An AWS API Gateway resource

# SAM/CloudFormation snippet — HTTP API with JWT authorizer
Resources:
  Api:
    Type: AWS::Serverless::HttpApi
    Properties:
      Auth:
        DefaultAuthorizer: JwtAuth
        Authorizers:
          JwtAuth:
            JwtConfiguration:
              issuer: https://auth.example.com/
              audience:
                - api.example.com
            IdentitySource: "$request.header.Authorization"
      RouteSettings:
        "POST /orders":
          ThrottlingBurstLimit: 100
          ThrottlingRateLimit:  50
        "GET /catalog/{proxy+}":
          ThrottlingBurstLimit: 5000
          ThrottlingRateLimit:  2000

  OrdersFn:
    Type: AWS::Serverless::Function
    Properties:
      Handler: orders.handler
      Events:
        CreateOrder:
          Type: HttpApi
          Properties:
            ApiId: !Ref Api
            Path: /orders
            Method: POST

Operational Concerns

Why The Edge Needs Extra Care

The Problem: Every request goes through the gateway. If it’s down, your platform is down — even if every backend service is healthy.

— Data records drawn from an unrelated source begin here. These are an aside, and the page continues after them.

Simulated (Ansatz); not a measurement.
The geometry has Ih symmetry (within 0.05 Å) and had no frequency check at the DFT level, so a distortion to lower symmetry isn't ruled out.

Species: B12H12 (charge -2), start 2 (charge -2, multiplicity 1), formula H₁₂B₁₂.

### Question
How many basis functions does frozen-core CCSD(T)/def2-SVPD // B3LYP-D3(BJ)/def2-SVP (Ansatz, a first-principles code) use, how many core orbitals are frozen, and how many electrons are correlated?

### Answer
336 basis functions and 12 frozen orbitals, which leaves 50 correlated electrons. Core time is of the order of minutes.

The Solution: Treat the gateway as your most critical service. Multiple replicas, multiple AZs, blue/green deploys, separate change-management process from regular service deploys, and explicit fallback runbooks for the day it misbehaves.

The single-point-of-failure problem

A gateway is by definition a fan-in point. The standard mitigations:

N+1 replicas behind a load balancer — never run a single instance.
Multi-AZ — replicas in at least two availability zones, with health checks that fail traffic over.
Stateless — the gateway should hold no per-request state in memory; rate-limit counters and session caches live in Redis.
Capacity headroom — size for 2–3× peak. The day you need it, you really need it.
Bypass plan — for the rare disaster scenario, document how an internal team can call services directly. You hope to never use it.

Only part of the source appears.